With this, it will be convenient to consider the following amendments: No. 4, in page 1, line 17, leave out '20th August' and insert `7th May'.
No. 6, in page 1, line 24, leave out '16th' and insert '31st'.
No. 7, in clause 2, page 1, line 28, leave out '20th' and insert '30th'.
We come to an interesting set of amendments that fall into two groups: amendments Nos. 3 and 6 and amendments Nos. 4 and 7. I originally considered tabling an amendment to replace 20 December with 10 December, but the Table Office ruled me out of order. The Government's rules on tabling amendments prohibited that.
An important issue is at stake, so we tabled amendment No. 3. I wanted to make a point about the unfairness that might arise if someone's property deal were stamped on, for example, 15 December. They would say, "A few days later, we could have saved ourselves £1,000 or £2,000." The Government gave no warning of their intentions. On 19 or 20 December, they produced, like a rabbit out of a hat, a concession on stamp duty.
I realise that the amendment simply delays the problem. If the Government accepted our amendment, no doubt people who had their instruments stamped on 7 or 8 December would feel just as aggrieved as those who had their instruments stamped on 17 or 18 December.

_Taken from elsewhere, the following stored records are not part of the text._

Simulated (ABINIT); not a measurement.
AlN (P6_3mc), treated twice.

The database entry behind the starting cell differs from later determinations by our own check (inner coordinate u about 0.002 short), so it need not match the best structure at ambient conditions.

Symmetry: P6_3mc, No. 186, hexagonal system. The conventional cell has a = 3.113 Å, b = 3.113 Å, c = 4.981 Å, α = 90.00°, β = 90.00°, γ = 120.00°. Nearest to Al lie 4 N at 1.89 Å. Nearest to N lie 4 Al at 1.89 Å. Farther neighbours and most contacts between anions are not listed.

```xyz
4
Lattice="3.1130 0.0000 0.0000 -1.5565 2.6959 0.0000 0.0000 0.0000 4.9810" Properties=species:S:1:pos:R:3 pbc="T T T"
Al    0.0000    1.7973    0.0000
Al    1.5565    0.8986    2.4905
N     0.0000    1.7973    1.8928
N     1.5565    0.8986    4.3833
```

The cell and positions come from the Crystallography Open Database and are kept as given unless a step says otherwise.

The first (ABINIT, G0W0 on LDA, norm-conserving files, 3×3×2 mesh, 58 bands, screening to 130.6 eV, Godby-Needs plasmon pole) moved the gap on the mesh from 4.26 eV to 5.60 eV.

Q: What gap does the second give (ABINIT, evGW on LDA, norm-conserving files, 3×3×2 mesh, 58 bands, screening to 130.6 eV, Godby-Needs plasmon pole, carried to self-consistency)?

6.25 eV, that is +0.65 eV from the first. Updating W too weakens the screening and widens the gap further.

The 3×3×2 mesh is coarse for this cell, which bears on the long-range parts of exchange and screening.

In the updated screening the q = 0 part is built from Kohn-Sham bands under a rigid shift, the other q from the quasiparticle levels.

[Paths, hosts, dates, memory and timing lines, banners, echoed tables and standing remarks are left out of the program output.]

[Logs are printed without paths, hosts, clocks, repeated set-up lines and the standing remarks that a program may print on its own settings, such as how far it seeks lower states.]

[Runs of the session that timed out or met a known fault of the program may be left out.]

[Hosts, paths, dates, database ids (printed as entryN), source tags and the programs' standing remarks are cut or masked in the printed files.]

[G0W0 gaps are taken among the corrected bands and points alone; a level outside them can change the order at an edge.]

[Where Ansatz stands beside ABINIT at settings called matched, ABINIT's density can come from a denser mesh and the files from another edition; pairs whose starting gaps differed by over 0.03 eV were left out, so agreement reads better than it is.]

An article that appeared in The Independent on 11 January says:
On 29 November last year, Elaine and Graham Bradbury-Stewart completed the purchase of their home in Lightwater, Surrey. They paid £125,000. If they had moved just 20 days later they would have saved £1,250 in stamp duty—a sizeable chunk of their moving expenses of £5,500. Not surprisingly they feel somewhat aggrieved. Mr. Bradbury-Stewart says, 'We were "gobsmacked" as they say—£1,250 would have bought some new furniture, or the bathroom suite that we need. I can see no real justification for having the tax in the first place. It is the Government taking 1 per cent. for nothing.' Neither Graham nor Elaine believes that increasing the threshold temporarily will boost the housing market.
On Second Reading, I produced a fair amount of
evidence to show the veracity of that statement. People regard it as an election ploy. That is the purpose of the Bill—an election ploy.
If the hon. Gentleman will let me answer him, I shall be happy to give way to him again. He must examine who has spoken in the debate. One Tory Back Bencher has spoken, but four or five Opposition Back Benchers have spoken. That makes my point. It shows bad grace for the hon. Gentleman to complain that I am calling the Bill a gimmick when the main tenor and thrust of my Second Reading speech was to that effect. If the hon. Gentleman wants to intervene again, I shall give way.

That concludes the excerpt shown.